My wife never gets sick. She has an iron will and boundless energy, I often remark that Rach has another gear that most normal folks just don't have. Well, yesterday she got sick. I was staying home already since I was a little under the weather, which happens on a bi-monthly basis. Around 10AM she casually mentioned ot me that she was tired and proceeded to sleep the rest of the day and all night long. I started getting a little antsy around 10PM when she came down to get some tea, drank two sips, and went back to bed. This morning I was certain it was strep. Her voice was scratchy and wavering and she still had no energy. I had a meeting to get to this AM and took the kids to daycare so she could get some rest. As I was writing this I reminded myself to call and check up on her, but got no answer at home and her cell. I busied myself for a few more minutes and tried a few more times for the next 30 minutes or so. I must admit that I got a little panicked.

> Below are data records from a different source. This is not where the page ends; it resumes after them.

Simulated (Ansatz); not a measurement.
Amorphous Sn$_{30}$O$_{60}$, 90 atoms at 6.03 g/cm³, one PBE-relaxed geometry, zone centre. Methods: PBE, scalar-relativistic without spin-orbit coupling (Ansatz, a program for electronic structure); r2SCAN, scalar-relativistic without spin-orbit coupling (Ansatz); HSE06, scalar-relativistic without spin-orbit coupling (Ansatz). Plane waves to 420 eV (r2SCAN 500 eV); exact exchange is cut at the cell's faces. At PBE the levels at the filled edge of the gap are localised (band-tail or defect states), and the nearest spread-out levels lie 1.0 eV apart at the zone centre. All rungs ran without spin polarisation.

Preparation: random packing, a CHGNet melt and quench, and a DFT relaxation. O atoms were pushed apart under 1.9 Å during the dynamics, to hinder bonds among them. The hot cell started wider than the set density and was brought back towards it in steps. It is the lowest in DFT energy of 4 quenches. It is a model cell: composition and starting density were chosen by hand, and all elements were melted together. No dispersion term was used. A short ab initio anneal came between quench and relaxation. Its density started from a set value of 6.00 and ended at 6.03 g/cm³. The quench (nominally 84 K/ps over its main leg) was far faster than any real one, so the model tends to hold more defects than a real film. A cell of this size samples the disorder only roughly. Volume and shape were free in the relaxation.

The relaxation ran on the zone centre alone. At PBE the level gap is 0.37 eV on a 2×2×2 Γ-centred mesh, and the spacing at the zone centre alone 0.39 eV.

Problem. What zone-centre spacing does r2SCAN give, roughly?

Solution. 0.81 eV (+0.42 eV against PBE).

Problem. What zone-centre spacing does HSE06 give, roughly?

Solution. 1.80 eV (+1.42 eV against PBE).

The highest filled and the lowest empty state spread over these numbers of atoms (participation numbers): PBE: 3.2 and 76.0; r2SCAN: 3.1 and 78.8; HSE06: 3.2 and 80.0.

She finally called me back from her car just a mminute ago and let me know she was on the way to immediate care, and I let myself breathe again. I know its nothing, but it kind of pisses me off that I have to get reminded of how important she is to me, just being there for me.
That has nothing to do with the title of the post, and I'm struggling to find a reason for it. I think Ive come up with the fact that I feel like such a palooka sometimes, taking more than I give. I really got to work on that.